September 19, 2012 by bethanjthomas
There are nights in your life that are worthy of note and a few weeks ago, at a tea exhibition and investment fair in Xiamen, I had one of those nights.
It started innocently enough, with considerable amounts of tea tasting at the booths of many tea producers. Jasmine tea that made my head tingle and rock teas with a mineral mouth feel that lasted for hours. I was quite content. There were even gold people promoting coffee, all was well.

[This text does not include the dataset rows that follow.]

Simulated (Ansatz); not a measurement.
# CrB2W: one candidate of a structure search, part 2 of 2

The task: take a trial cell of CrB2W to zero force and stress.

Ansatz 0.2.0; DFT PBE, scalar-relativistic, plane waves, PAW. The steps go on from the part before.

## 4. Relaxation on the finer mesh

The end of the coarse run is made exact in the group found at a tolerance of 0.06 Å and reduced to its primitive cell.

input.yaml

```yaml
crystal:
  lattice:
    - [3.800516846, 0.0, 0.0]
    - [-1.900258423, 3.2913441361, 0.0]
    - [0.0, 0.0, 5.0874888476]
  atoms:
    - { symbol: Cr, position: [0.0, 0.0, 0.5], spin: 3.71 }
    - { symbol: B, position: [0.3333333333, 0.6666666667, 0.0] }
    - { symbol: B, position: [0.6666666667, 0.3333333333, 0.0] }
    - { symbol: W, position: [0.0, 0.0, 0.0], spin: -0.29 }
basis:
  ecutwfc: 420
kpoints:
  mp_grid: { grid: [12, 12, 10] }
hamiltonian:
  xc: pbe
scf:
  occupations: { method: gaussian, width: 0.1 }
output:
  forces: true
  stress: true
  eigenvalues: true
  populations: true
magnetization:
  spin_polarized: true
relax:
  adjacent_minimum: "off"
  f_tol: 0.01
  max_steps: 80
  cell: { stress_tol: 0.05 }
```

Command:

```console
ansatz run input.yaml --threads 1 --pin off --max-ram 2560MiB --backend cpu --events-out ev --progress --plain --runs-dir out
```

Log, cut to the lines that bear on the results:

But then came an innocent enough question – ‘Baisha (my Chinese pseudonym), you’ve been invited to speak to some government officials, would you be happy to prepare a few words for them?’. The question itself comes from my hosts, a local black tea company that I’ve spent time with since arriving in Fuzhou. I have nothing against government officials, and am happy for any chance to use my Mandarin. As a bonus, I could potentially improve the relations of the aforementioned tea company with local politicians. Everyone’s a winner, count me in.
However, 20 minutes later when I found myself walking into the ballroom of a local swanky hotel with over 200 people in it, I started to regret my decision. It turned out that my small meeting was actually a ‘match making seminar’ for foreign investors and Fujian agriculture companies. There were 30 delegates from Holland and the Province’s top agricultural officials were all present.
As my stoumach fell and nerves kicked in, I was quickly ushered to be the first ‘honoured foreign guest’ to make a speech. I spoke for 15 minutes or so about the tea trade between Britain and Fujian province (avoiding the Opium wars at all costs), my belief that Chinese tea was going to increase in popularity in the West over the next 10 years, and my happiness that the aforementioned black tea company was teaching me more about tea and are interested in exporting their tea to the UK.
I breathed a sigh of relief as I sunk into my chair in the audience and watched 5 Dutch agricultural business men make lengthy powerpoint presentations with the help of a Chinese translator. I started to regret not telling the room that I’d only been given 20 minutes notice about my slightly shabby speech.
There was no rest for the wicked though, as multiple photo opportunities were now available and I put my all into posing in the mandatory stiff upright standing position (de rigueur in the Middle Kingdom). I shook hands with many men, discussed my studies at the agricultural university and the work that I do for Newby in the UK.
I was just about ready to relax when I was told that I’d be sitting at the head table for the banquet that evening.
If you’ve spent any time in China, and you happen to be white and a girl (who looks around 8 years younger than you are), you’ll know what this means. Death by alcohol poisoning.
Whether I liked it or not, every single person that I’d met proceeded to force me to down a glass of wine with them to honour our meeting. The memories are slightly hazy but in total, approximately 20 people invited me to ‘干杯’ or ‘clean your glass’ by downing in one.
At one point the Agricultural Minister for Fujian swapped my small glass for a large one, and I lost the argument over whether this was fair almost immediately.
10 glasses in, a man opposite me started to demand that I find a Chinese husband and my insistence that I was quite happy with my Scottish boyfriend was met with absolute disgust.
15 glasses in, and a Dutch foreign office official tried to help me by offering to drink half of my glass of wine for me, but he was promptly told to sit down. If he really wanted to help, I could drink half a (400ml) glass of wine if he drank 3 full glasses in a row. I was on my own.
You must understand, that to refuse to drink without a vaguely decent excuse is considered very rude. Also, if you don’t drink at all then you are considered a bit of a wet fish. I was caught in a nightmare-ish scenario.
Let’s just say that when time was called, I ended up heading to karaoke with the Major of Limburg, I have vague memories of doing the moonwalk with a Tanzanian trade representative and I think I’ve agreed to open a tea house in Holland some time in 2014. Such is life.